The American economy, meanwhile, is on a slow but steady rise. Whether that is because, or in spite, of Obama's stimulus package and the Federal Reserve's various money-printing activities, the Western economy that is making up the most ground after the global meltdown of 2008 is the one that has shunned the siren song of cutting its way to prosperity and instead stuck to the 20th century wisdom of using government policy to prime the economic pumps.
Things are, of course, more complicated than that. The declaration of recession in Britain is based on snapshot figures that could yet be revised upward. The U.K. economy is more tightly tied to the suffering of nations such as Spain and Greece, which were top importers of British goods, when they had enough money to import anything.
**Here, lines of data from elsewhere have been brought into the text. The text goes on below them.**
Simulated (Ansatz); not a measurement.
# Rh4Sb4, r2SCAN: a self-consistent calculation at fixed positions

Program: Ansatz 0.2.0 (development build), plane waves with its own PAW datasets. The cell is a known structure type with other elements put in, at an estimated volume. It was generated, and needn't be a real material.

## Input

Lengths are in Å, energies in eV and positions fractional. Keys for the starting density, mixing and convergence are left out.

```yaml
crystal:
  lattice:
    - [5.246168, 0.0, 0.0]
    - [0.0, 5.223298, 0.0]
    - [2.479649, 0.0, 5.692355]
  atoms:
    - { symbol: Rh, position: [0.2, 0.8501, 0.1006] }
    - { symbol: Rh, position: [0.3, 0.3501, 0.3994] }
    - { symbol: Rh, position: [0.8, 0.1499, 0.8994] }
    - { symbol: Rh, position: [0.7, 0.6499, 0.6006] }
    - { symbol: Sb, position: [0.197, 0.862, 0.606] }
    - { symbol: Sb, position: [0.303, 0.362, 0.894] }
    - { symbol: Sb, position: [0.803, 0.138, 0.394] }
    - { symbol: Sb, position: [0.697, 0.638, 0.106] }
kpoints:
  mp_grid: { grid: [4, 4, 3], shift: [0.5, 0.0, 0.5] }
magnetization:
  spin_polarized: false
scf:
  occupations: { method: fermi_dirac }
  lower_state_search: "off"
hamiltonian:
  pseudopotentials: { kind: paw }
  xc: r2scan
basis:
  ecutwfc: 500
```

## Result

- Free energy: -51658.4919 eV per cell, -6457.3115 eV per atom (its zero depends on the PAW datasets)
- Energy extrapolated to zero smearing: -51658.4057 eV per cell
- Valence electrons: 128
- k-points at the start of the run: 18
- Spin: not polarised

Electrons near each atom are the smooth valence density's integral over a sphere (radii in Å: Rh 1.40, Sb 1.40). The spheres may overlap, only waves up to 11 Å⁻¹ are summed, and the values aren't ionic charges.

But the graphs drawn by economy watchers show a clear correlation if not causation between the installation of Prime Minister David Cameron's austerity programs, which slashed public sector spending in an attempt to completely erase that government's deficit in just seven years, and the second decline in the nation's economic growth.
In this, Britain's example more clearly illustrates the fate of nations that follow what is now, in America, the Republican line, as laid out by House budget maven Rep. Paul Ryan and endorsed by apparent presidential nominee Mitt Romney: Slash spending and watch as the economy regenerates.
It is still not clear, as the British experience shows, how either a nation's economy or its government's long-range fiscal health are aided by cutting off the flow of money, causing unemployment, reduced consumer spending, anemic tax bases and all the other things that drag down anyone's economy.
National economies are too complicated to draw a simple conclusion from one set of figures. But data available so far suggests that austerity is not the way to growth, or to long-term debt reduction.